I wonder that too! If I remember correctly, it did well when Perkins was there, but then all the Perkins in this area were shut down. After Perkins, it was just one fail after another. Most of them started out really well too. Very strange indeed.
There are a few "cursed" restaurant buildings around here... I would include Pho Saigon; the original Golden Corral AKA Coco Cantina; Perkins AKA DB McMillans; Roy Rogers which was a few other no-name joints (Cuz's Country Kitchen) which is now Chesapeake Custom Embroidery; Willows which went thru several iterations; there are probably others I'm not remembering.
There are a few common factors from my point of view.
1) Lousy maintenance. Business owners around here seem to have a very short-sighted view of how much money they must allocate for facility renovations. Sometimes I'm astounded at how often Panera Bread changes something about its interior, but as a consequence it always looks fresh and clean and new. That keeps people coming back. By contrast, I generally avoid (for example) IHOP because the bathrooms are a stinking mess and the general interior feels like something straight out of the 80s. My guess is that Western Steer (corner of 4/235, now a WaWa) closed in the early 90's because it was unsustainably grungy inside and needed a complete gut and rebuild to clean it up. I don't even want to know what's in the kitchen and the food from places like that.
2) Too narrow a target market. Cuz's Country Kitchen, serving "southern Gospel" food on Styrofoam plates and plastic cups? Potential market share was near zero from day one. That's been true of many of the other failures.
3) People's desire for new, new, new. When a new place opens nearby, it slurps up all the traffic for a while. That can devastate a small-town, non-chain place that's riding the thin edge of financial solvency. Coco Cantina wasn't bad, but was probably done in by a couple direct competitors with bigger names taking their core customers. With Cracker Barrel open, I'm surprised IHOP is still alive.
4) Memory. I think people still associate the location (unfairly) with the mess that was there before, and write it off their "places I enjoy" mental list.

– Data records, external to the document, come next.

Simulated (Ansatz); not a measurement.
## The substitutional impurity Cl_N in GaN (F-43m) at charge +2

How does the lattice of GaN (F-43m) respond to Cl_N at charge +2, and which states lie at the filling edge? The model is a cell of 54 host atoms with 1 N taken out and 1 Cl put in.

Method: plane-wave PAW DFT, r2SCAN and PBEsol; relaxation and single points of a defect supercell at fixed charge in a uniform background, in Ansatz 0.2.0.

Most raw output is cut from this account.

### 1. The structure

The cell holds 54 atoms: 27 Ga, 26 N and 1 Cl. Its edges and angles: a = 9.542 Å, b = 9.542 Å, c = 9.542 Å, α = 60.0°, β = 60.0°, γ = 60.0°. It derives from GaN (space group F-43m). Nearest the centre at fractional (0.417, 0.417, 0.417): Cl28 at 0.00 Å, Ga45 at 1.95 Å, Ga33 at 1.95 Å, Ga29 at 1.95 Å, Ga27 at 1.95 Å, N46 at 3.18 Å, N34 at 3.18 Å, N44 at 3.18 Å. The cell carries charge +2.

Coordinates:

5) Drop-off in quality. New places often bring in star managers from Corporate to get things kicked off. Then a year later they're running on local talent only, who just never "got" the culture of successful restauranteering. Ever watch Restaurant:Impossible or Bar Rescue shows? Cool. But do you ever read the followup information from real customers? Usually within a month they're back to their failing ways of doing business. Something like 60-70% of rescued places fail within a year or two. The owner just can't change their stripes, and the quality doesn't stick.